I’m trying to set up Win ↔ Linux sync, and stumbled upon a concrete roadblock.
If I set a location outside a home folder on Linux, e.g. /share/sync (where /share is a dedicated btrfs partition), the sync does not happen, even though the Syncthing page says everything is up to date and shows the total file size correctly. The Linux folder just stays empty.
If I leave the default location, or use any folder in home, (~/Sync), the sync works as expected.
No matter how many times I tried to re-share the folder from both sides, the result is the same. I also tried to use symlinks, only to learn the hard way that they are not supported.
Could not find anything of relevance in the logs yet.
Any suggestions?
System info:
Syncthing v1.28.1
Linux Manjaro 24.1 with btrfs
Kernel version 6.11.10
Please use ps -ef | grep sync to confirm what user owns the Syncthing process. Then you can use su to become that user and confirm read and write access to that directory.
Typically if files are supposedly synced but not visible, it’s because your running in a Docker container and haven’t mapped the volumes properly. Is that the case?
The ps command shows that the process is running under correct user (me). However, I see two Syncthing processes running. Is this normal? Could it be because I am using Syncthing Tray as a GUI client (both on Windows and Linux)?
Super weird. Anything in the log? If not turn on the following debugs (I recommend one at a time) fs, sync, while inducing the behavior, and see if anything lets us know what the problem is.
I’ve enabled the debug logging, but it is not clear what kind of messages I should look for, as there seems to be no distinction between info messages, warnings, and errors.
The first thing I see is that /workspace/Work is owned by root:root while Syncthing is running under user andy.
Your solution changing the directory permissions to read/write for everyone would work, but is way overkill unless there are other users in addition to andy who will be reading/writing to that same directory – but if that’s the case, you’re going to end up with quite a messy pile of permissions to eventually deal with. Much better to take a more granular approach by changing the ownership instead:
chown -R andy: /workspace/Work
However, I don’t think that’s the core permissions issue…
It’s very unusual that your Syncthing binary is installed in /app/bin. Most often it’s /usr/bin/, possibly /usr/local/bin, or even ~/.local/bin.
Manjaro is based on Arch Linux, which means it’s using Pacman as the package manager, so a pacman -Syu syncthing would have dropped the binary into /usr/bin.
I downloaded the latest ISO from https://manjaro.org/ to take a closer look. I’m vary familiar with Arch Linux that Manjaro is based on, but other than being aware of Manjaro, hadn’t used it before.

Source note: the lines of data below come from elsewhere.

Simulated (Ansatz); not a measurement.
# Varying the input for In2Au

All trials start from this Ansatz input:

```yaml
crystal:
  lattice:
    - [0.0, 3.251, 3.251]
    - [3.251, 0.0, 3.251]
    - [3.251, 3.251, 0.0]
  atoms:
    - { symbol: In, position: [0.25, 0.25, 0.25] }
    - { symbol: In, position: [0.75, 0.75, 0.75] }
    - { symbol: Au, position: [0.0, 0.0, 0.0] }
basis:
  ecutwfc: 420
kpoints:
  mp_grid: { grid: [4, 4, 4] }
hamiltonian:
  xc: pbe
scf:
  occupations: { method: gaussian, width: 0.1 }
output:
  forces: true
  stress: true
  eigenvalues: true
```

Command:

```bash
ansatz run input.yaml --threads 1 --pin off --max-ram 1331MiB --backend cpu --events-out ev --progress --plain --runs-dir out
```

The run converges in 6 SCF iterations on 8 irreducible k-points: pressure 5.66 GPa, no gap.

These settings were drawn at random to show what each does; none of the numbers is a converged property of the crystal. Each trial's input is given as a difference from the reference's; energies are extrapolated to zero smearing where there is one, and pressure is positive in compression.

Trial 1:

Manjaro’s official Syncthing package installs to /usr/bin just like Arch Linux, Debian, Ubuntu, Fedora and other Linux distros not using containers or an immutable root filesystem, so it appears that you’ve got a custom Manjaro setup because the directory /app didn’t exist in my test installation.
You’ll need to review Syncthing’s logs and perhaps post screenshots of Syncthing’s UI, because with global read/write permissions on /workspace/Work there’s no reason Syncthing can’t use it unless there’s something external blocking Syncthing.
I installed Manjaro using the official iso file, with no modifications. Then I installed some non-system software, including Syncthing.
Today I re-installed Syncthing and Syncthing Tray, and set it to auto-start as a systemd user service, as described in the official docs. That seems to have fixed the issue.